Coach Owned-Step 1: Preparation

Coach Owned-Step 1: Preparation

 | Saturday, February 18, 2017

The first step is to ask yourself why you want to be a team owner. You will be the focal point of this venture and you need to be very clear about your motives. Why do you want to leave the mainstream and plunge into the unknown?  Secondly, make sure you personally can handle the task: emotionally, physically, socially and financially, before you begin. Be sure to consider family involvement and obligations. Realize that coaching may quickly become secondary to running the business side of your club. The business can become all consuming and success is not guaranteed. 

Here are some preliminary steps you need to take.

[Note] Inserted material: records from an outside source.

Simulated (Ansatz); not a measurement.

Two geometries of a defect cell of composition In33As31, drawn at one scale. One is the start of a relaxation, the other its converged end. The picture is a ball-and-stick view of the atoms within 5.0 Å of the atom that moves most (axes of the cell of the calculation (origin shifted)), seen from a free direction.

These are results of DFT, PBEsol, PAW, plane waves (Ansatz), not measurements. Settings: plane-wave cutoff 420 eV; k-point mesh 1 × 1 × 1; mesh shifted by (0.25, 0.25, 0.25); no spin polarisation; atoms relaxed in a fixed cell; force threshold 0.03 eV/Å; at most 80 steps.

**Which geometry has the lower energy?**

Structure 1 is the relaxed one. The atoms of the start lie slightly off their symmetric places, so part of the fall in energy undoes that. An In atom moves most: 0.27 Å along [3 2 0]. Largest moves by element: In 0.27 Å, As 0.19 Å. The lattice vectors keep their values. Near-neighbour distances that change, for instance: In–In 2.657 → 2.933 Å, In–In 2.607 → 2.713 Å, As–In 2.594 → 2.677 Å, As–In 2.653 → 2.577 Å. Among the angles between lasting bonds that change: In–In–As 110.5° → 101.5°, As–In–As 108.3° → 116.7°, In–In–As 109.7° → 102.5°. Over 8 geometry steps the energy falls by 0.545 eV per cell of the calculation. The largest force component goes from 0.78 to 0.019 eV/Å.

  1. Decide what does your picture of success look like. Sharing administrative time with daily “hands on” responsibilities is a challenge. You have to have a personal vision and a passion for your goal. Have a clear picture of where you want to go.
  2. Share the vision. To motivate others to help you succeed, develop a “vision message" that helps people immediately recognize what you offer. Use the “elevator pitch” concept.  If you only have a minute-or-so riding with someone on an elevator, how will you convey your message?  Your vision message has to be a brief, powerful message that's based on the benefit you will offer to your clients.
  3. Do your research. Organizations pay a lot of money to professional consultants to find out what people really want. You can do this yourself by researching and visiting existing businesses and swim clubs. Use the internet for research and get out and talk to people, especially coaches who have succeeded in starting their own businesses. This real-world information will save you time, money and frustration. Also:
    • Research recent articles written about swim clubs, especially coach owned ventures.
    • Investigate the marketplace and report the latest trends and best strategies.
    • Find new resources, outstanding ideas and new contacts that will help you grow. 
    • Contact your local Small Business Administration (SBA) office, Chamber of Commerce or your nearest SCORE chapter  SCORE is a nonprofit association dedicated to educating entrepreneurs and to the formation, growth and success of small business nationwide.   
  4. Write everything down. Use a log book or daily planner and track all meeting dates, attendees and discussions. This will be a great resource and reference later on.  A sample of things you want to record:
    • Insurance issues. Have you discovered things for which insurance is either too costly or unavailable? Do you need to revise your planning?
    • Legal and financial discussions. What have you learned about types of corporate or business structures you are considering? What legal advice have you received on starting and protecting your business?
    • Record any setbacks or challenges you discover and create action steps to deal with these challenges.
    • Record new opportunities you discover.
  5. Develop a one page script. You already developed an “elevator pitch” to share your vision. Now develop a more in depth description of what you plan to do. Speak positively about your vision and plan to inspire others to help you succeed. This will help you synthesize your thoughts and plans. In your script:
    • Confirm your passion and share your past successful experiences
    • Focus on the benefits you bring to your new venture
    • Explain why someone would pick your program over another offered in the same area
    • Show how it will work
    • Reference where it is now working
    • Share a brief biography of yourself
    • Your one-pager becomes the foundation for all of your planning. It can be used to open conversations with all sorts of potential supporters.
  6. Plan to improve your plan. Don’t let your judgment be clouded by passion. Gather your supporters and talk through issues. They can provide honest and objective feedback on how to improve your methods. It's important to obtain feedback early in your planning process.  Open by reading your one-pager and then ask for honest feedback: 
    • How can I improve my idea?
    • Is my vision appropriate?
    • During the session, keep an open mind and don't defend yourself. Write down every idea. Afterward, analyze the ideas, and keep and implement those that are most useful. Hold additional meetings as necessary.